Maryland's Future Transit Hub "Severely Compromised" by Construction Errors

Wednesday, March 20, 2013

Silver Spring Transit Center (photo by ThisIsBossi via flickr)

(Matt Bush -- Washington, D.C., WAMU) An independent report on the yet-to-be-opened Silver Spring Transit Center shows the transit hub is plagued by flaws that will render it unfit to open unless fixed.

The transit hub, which will connect commuters to rail, Metro, buses, bikes and cabs, was scheduled to have opened two years ago, but has been dogged by construction errors and cost overruns. After seeing cracks in the concrete last year, Montgomery County commissioned a report on the SSTC from structural engineering firm KCE.

And now that report concludes the problems with the center go far beyond cracked concrete.

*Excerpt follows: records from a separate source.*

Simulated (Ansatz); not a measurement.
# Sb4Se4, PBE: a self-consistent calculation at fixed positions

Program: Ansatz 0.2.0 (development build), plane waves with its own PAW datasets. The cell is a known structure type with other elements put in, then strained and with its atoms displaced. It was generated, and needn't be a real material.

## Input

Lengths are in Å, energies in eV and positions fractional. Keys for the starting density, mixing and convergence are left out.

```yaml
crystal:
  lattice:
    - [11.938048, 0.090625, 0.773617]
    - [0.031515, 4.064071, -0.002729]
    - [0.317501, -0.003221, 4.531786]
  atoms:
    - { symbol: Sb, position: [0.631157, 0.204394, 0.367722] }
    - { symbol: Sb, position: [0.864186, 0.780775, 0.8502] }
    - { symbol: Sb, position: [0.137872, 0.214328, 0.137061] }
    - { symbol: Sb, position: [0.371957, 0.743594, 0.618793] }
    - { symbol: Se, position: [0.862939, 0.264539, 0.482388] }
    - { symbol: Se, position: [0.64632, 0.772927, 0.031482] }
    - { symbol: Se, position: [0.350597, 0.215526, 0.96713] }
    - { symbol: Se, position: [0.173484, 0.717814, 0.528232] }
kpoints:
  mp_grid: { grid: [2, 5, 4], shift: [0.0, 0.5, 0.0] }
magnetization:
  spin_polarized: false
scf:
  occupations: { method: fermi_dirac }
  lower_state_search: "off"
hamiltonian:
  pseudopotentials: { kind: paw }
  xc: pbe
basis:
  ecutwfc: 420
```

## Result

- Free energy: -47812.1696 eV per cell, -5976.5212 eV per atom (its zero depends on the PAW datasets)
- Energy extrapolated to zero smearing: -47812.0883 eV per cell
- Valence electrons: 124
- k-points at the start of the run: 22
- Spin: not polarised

In a statement, county executive Isiah Leggett says the center as currently constructed is "severely compromised." According to his statement:  "The facility contains significant and serious design and construction defects, including excessive cracking, missing post-tensioning cables, inadequate reinforcing steel, and concrete of insufficient strength and thickness.  These deficiencies not only compromise the structural integrity of the facility but could also begin to impact the Transit Center’s durability far earlier than expected, thus shortening its useful life.  At worst, if no changes are made, some of the facility’s elements may not withstand the loads they are intended to support – thereby putting the many users of the center at potential risk."

Read the full report here.

Earlier this year contractor Foulger-Pratt said the county has needlessly delayed the opening of the center as it awaited this report.

At this time, there is no timetable as to when the center will open.